The Analytics Engine contains data from the ERA5 reanalysis dataset that has been dynamically downscaled to 3km resolution over California. This dataset allows users to study the historical record or specific meteorological events like heatwaves and droughts.

Historical runs from Global Climate models

Referred to as “Historical Climate” in the Analytics Engine

Historical runs of Global Climate Models (GCMs) are simulations that use the historical record of greenhouse gas concentrations as inputs. Using combined simulations of the atmosphere, ocean, and land surface, GCMs produce a physically consistent timeline of plausible climate conditions over the historical period. Unlike reanalysis data, these simulations do not reproduce specific events from the historical record , but instead represent the general conditions during that time period.

Each simulation from a climate model produces unique weather events and represents the internal variability of the climate system slightly differently. When climate models are used to simulate future conditions, this variability between realizations can help determine the range of potential future realities. When climate models are run over the historical period, the variability across model realizations represents the range of possible conditions that could have occurred.

When calculating change signals between the past and future climate, the historical data from GCM runs provides an essential baseline to characterize climate change in each model. Because each climate model has a unique physical representation of the world, climate change signals are the most accurate when calculated relative to the historical period of the same climate model.

The Analytics Engine contains simulations over the historical period for all of the dynamically (WRF) and statistically (LOCA2) downscaled climate simulations. Because the latest generation of underlying GCMs were run starting in 2016, the historical period for models in the Analytics Engine runs through 2014, after which the simulations split into estimated future scenarios. The WRF simulations have a historical period of 1980-2014, and the LOCA2 historical simulations extend from 1950-2014.

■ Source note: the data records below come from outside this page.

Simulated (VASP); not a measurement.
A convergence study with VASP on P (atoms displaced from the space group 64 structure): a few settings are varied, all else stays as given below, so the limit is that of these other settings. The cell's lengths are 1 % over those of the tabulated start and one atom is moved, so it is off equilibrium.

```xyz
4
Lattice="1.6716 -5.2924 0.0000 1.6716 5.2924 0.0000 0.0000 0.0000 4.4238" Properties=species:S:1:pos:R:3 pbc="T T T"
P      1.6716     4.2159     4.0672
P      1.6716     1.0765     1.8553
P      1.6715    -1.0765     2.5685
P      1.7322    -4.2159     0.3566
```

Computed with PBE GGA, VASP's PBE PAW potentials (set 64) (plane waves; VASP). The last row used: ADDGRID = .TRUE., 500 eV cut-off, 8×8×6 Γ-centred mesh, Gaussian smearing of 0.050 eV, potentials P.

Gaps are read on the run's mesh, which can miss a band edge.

A note on comparing reanalysis with historical climate simulations:

To evaluate how well climate models represent particular features of the climate, it can be very useful to compare historical climate simulations to reanalysis. When making these comparisons, it is important to remember that the climate model data will not match the year-to-year historical record in the reanalysis data. Instead, comparisons should be made by aggregating data over a sufficiently long time period (typically at least 30 years) that samples the range of the climate’s natural variability.

Is the data on the Analytics Engine credible?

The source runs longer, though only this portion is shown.